And so the tradition continues. Despite these three buildings being founded in the past 25 years, the rich have always used Oxford as a means to sanctify their image in times of unpopularity.
During the Rhodes Must Fall debate, rhetoric suggested that Rhodes and Codrington are only criticised in 21st century dialogue, and were universally admired in their own eras.
While I want to be very clear in not equating white supremacy or slavery with the acts of Blavatnik, Saïd or the Sacklers, they were met with similar controversy in their time. Codrington’s donation followed a number of scandals, in which he was taken to court for abusing his power as governor, and his reputation as a soldier was heavily damaged. Oriel’s own website describes opposition to the Rhodes statue as early as 1906, quoting one alumnus who stated: “I am not in love with the ‘Imperial’ spirit.” The RMF campaign didn’t succeed in removing Rhodes, but it would perhaps be even more successful if it prevented the Rhodes statues of the future.

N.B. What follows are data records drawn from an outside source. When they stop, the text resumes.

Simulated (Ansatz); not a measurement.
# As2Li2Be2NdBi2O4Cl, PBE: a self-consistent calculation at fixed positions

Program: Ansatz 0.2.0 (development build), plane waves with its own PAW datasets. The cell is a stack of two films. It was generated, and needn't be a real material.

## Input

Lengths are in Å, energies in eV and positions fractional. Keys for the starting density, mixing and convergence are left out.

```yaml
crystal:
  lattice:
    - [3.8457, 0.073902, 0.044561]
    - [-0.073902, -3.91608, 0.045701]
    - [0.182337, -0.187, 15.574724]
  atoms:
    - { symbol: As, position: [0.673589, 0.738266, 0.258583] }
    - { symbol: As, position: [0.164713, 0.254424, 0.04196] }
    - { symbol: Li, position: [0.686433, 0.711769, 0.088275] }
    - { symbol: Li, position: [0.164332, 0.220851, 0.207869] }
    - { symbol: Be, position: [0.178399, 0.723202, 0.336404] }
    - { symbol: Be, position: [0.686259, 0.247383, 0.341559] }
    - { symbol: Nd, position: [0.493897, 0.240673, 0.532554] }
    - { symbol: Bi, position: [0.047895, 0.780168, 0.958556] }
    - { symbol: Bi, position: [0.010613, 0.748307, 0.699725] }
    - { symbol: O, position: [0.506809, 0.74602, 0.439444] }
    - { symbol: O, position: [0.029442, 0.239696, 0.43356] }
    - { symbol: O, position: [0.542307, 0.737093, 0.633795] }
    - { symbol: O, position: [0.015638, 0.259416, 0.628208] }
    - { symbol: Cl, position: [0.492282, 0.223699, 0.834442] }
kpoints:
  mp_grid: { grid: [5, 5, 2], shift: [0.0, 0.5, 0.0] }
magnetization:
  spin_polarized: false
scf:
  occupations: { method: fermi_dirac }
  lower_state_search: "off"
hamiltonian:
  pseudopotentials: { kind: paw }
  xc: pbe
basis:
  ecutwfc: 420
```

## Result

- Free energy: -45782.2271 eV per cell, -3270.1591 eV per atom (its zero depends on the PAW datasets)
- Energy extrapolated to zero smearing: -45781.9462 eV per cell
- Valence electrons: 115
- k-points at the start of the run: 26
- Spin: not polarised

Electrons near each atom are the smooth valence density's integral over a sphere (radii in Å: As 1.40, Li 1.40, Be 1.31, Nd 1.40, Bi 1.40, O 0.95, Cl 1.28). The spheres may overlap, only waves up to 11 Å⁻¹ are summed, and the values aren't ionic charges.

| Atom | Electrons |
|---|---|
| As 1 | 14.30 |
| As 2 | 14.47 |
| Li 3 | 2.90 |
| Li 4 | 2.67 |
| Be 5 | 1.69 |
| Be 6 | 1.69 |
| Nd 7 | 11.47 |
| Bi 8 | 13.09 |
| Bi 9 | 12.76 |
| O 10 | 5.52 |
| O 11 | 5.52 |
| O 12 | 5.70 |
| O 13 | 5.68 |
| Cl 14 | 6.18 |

There will be those that argue such donations are worth the research that can be funded and those that claim it does not matter whose name is on a building. But donations only substituted 6% of the university’s funding in 2016 and symbolically, supporting these figures does matter. It promotes a message of money over morals that puts conscientious potential applicants off applying. It glorifies cronyism, arms dealing, tax evasion and more for students that will become many of the next generation of leading world figures, and for students of the future.
In a hundred years Oxford’s opposition to his vanity project will be forgotten, but Blavatnik’s bad name will still be immortalised.